LONDON, Feb 6: In the last three days there have been three additions to the British government’s charge sheet — two on torture and one on civilian deaths in Afghanistan.

The first is about Britian’s complicity in torture of its citizens in Pakistan, the second concerns colluding with the US in Guatanamo torture cover-up and the third about actual civilian deaths in Afghanistan at the hands of British army.

British intelligence agents have been accused of colluding in the torture of terrorism suspects by Pakistan’s Inter-Services Intelligence Agency (ISI).

It has also been accused of capitulating to threats from the Bush administration that, if the high court makes public evidence of torture by the CIA on a prisoner held at Guantánamo Bay, the US will stop sharing intelligence about terrorism with the UK. And on Thursday it was revealed that the ministry of defence had deliberately kept the civilian death figures caused by army actions in Afghanistan very low.

Media reports hold senior civil servants and ministers responsible for allowing coercive interrogation techniques – and worse – to be used in Iraq and then their use covered up.
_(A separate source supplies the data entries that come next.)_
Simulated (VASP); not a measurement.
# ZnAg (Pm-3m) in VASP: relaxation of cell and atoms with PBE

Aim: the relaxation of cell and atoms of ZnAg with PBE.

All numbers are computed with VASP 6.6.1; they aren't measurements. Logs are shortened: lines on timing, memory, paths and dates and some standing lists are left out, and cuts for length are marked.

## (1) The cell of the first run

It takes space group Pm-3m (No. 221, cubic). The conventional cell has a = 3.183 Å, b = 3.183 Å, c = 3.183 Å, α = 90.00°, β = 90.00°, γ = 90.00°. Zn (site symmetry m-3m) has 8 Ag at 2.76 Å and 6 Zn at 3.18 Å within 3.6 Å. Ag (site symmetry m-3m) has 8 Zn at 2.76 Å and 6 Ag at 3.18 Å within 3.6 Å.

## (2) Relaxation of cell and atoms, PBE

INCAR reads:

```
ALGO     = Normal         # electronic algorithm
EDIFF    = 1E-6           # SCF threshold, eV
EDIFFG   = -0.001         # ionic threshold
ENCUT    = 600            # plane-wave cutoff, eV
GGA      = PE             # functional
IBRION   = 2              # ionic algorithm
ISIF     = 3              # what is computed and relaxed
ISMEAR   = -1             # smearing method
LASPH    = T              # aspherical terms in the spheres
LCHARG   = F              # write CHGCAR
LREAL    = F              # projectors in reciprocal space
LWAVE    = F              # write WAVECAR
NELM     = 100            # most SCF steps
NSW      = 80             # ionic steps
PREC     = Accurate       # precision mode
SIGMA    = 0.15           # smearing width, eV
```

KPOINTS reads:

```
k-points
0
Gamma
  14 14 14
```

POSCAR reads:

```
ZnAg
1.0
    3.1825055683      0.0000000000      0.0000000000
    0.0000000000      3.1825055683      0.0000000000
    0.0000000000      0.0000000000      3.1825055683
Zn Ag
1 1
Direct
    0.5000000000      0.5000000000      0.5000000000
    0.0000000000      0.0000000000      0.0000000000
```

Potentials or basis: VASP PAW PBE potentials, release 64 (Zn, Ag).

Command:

On Friday the Guardian in its report ‘Throwing us off the scent in Afghanistan’ said the arrest of a senior British officer in Afghanistan on charges of leaking classified information has been met with shock and unease among humanitarian aid workers there.

Lt-Col Owen McNally, 48, is being held by military police in Kabul before being interviewed and flown home to face further investigation.

The ministry of defence said in a statement: “We can confirm that a British army officer has been arrested in Afghanistan on suspicion of breaching the Official Secrets Act. He is being returned to the UK for questioning. The investigation has been referred from the ministry to the Metropolitan Police and is now under consideration.”

No further details will be released at this stage.

However, a number of British newspapers have cited unidentified “senior sources” who have insinuated that McNally was having an affair with Rachel Reid, a former BBC journalist who is now working for Human Rights Watch in Afghanistan.

In a statement released through her lawyer Reid strongly denied allegations in the Sun and Times newspapers of impropriety as being “utterly false”.

The statement said: “Ms Reid has only met the colonel on two occasions, both of which were authorised meetings at the Nato base in Kabul.

The meetings were conducted in the presence of other officials. At these two meetings this colonel and other officials voluntarily answered Ms Reid’s questions about Nato’s knowledge and responsibility for civilian casualties. Ms Reid acted throughout with propriety and professionalism.

Any suggestion or imputation made to the contrary — that she had a relationship with the colonel that was other than at arm’s length — will be met with legal proceedings. Ms Reid is an experienced former BBC journalist and it appears very likely that someone at the MoD is engaging in black propaganda, dishonestly spinning that there was a ‘close relationship’ — nudge, nudge, wink, wink.

This behaviour by an agent of the British government is truly shocking, and the person concerned must be unmasked and punished.”